No – this product is intended for indoor use only. The cassette and its components are not weather-proof or sealed against moisture. “Non-aggressive” indoor environments (like offices, labs, data centres, or telecom closets) are ideal. This means a location without excessive dust, humidity, chemical fumes, or extreme temperatures. In such environments the cassette can perform reliably over the long term. If you need to deploy fibre connections outdoors or in industrial areas, you would have to place this cassette inside a properly rated outdoor enclosure or use solutions specifically designed for outdoor/harsh conditions (such as weatherproof sealed connectors or splice closures). In summary, treat the HDX 12F cassette as an indoor-only component for best results.

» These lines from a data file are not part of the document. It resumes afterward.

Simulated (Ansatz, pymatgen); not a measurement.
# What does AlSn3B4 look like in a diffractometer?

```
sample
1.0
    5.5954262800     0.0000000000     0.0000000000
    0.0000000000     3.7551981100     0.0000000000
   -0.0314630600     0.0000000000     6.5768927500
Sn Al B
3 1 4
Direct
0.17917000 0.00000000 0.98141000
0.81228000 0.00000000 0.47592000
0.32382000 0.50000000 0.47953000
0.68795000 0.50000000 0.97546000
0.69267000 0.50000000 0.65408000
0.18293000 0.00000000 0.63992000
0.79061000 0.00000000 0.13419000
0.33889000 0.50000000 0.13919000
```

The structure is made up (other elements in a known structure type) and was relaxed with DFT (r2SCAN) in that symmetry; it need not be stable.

Not in any significant way. The cassette itself is passive and only contributes a small insertion loss (typically well under 1 dB). As long as your overall link loss budget isn’t exceeded, the presence of the cassette won’t noticeably shorten the achievable distance. The maximum link distance is primarily determined by your fibre type and the transceiver optics in use, rather than the cassette. For example, using OM4 multimode fibre, 40 GbE signals can reach around 100–150 metres regardless of whether a cassette is in line; using OS2 single-mode fibre, links can span several kilometres with appropriate lasers. The cassette’s low loss ensures you can still approach those distance limits. It’s always good practice to account for the cassette’s insertion loss in your link budget calculation, but if designed correctly, your network will meet distance requirements with the cassette installed.